In short, no.
We’re getting a lot of repeated themes and posts lately… These particular posts often strike me as, reactionary, upon only realizing the cut they take after a few sales. Although I am not suggesting this is what happened in your case.
I’ve had over a decade of experience working as a freelancer (on and off over the last 20 years.) I was working freelance long before Fiverr or any of these sites. And they are a god-send in many ways.
In the service industry (and especially with very large clients) They can take 30-60 days to pay on an invoice (at least in my country and in my personal and extended experience), and with that you may have to chase them. With Fiverr you know you’re paid already, and just have to wait, what is in fact a very reasonable period. I’ve even had clients who didn’t pay in full or I had to chase for several months, it can be a pain and take extra time from your actual work.
I’m lucky now though as I’ve many clients who pay on delivery of the content, but there are still some of the larger agencies and companies that have to pass the invoice onto the finance department who pay out on all invoices on day-x of every month. I make some pay 50% up-front if they are an unknown entity to me, but that can also be a deal-breaker. So, all of this is why platforms that hold the money for x period and then pay you are win-win. You don’t have to chase and you can plan as you know how your cashflow is going to be.
As for the 20%. Agents take a cut, Publishers take a cut, it;s all standard as they are all providing a service themselves. Advertising costs money too, if you do all your business out of your own website, that costs in hosting and the SEO and time required to drive business to your site. ALL of that is handled on a storefront platform like this.
If 20% is too much for all of the above, then try to do it without Fiverr and see how it goes for a while. As a new startup it’s very tough to get rolling, especially in this gig economy. I’d rather give up 20% of something than 0% of nothing, which is what I’d get from Fiverr if I didn’t use their service too.
If you’ve not budgeted for the 20%, and it makes the work unfeasible, then price at a higher rate, or bear with the current rate until the time is right to price higher. There are workarounds. For example, if you were a voice actor working for 100 words for $5, then offer 80 words for $5, that way you’re working less for the same money and it should balance out. It’s not unethical either, you’re just adjusting your rates to factor for an unanticipated overhead, it’s business at the end of the day, not charity.

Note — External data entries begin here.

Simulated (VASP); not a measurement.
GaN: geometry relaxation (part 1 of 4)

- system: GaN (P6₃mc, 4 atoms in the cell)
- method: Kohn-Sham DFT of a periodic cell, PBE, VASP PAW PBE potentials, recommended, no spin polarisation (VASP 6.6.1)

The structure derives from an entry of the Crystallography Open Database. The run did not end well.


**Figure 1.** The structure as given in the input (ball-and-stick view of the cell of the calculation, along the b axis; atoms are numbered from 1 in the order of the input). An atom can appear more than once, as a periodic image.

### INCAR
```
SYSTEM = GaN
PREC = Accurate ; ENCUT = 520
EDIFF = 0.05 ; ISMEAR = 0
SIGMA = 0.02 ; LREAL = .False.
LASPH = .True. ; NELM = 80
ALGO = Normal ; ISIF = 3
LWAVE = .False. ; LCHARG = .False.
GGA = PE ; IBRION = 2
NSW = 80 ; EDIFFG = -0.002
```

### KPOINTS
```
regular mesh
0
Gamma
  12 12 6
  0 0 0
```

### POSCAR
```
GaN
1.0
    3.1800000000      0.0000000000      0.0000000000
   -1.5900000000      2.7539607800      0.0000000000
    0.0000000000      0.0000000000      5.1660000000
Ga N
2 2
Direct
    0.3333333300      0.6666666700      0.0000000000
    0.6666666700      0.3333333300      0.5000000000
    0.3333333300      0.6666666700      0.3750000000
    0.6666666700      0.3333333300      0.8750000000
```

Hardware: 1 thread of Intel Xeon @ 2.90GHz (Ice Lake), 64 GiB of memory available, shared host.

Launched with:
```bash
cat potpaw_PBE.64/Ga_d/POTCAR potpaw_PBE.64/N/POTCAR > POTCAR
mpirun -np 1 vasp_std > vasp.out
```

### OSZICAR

There are probably lots of suggestions and much more to discuss, but all-in-all, Fiverr -whilst I don’t agree with all they do in respect to extra fees, or taking a cut of tips (imagine if restaurants did that, well, none that I ever worked in dipped into the tip jar, as it was for the servers - but I digress) for example- the 20% and the 14 day hold are fair, upfront and I have no issue with them, and if they make some interest in the meantime whilst it is in escrow, more power to them - Wish I’d thought of setting up a site like this back in the late 90s! I’d be like Scrooge McDuck by now.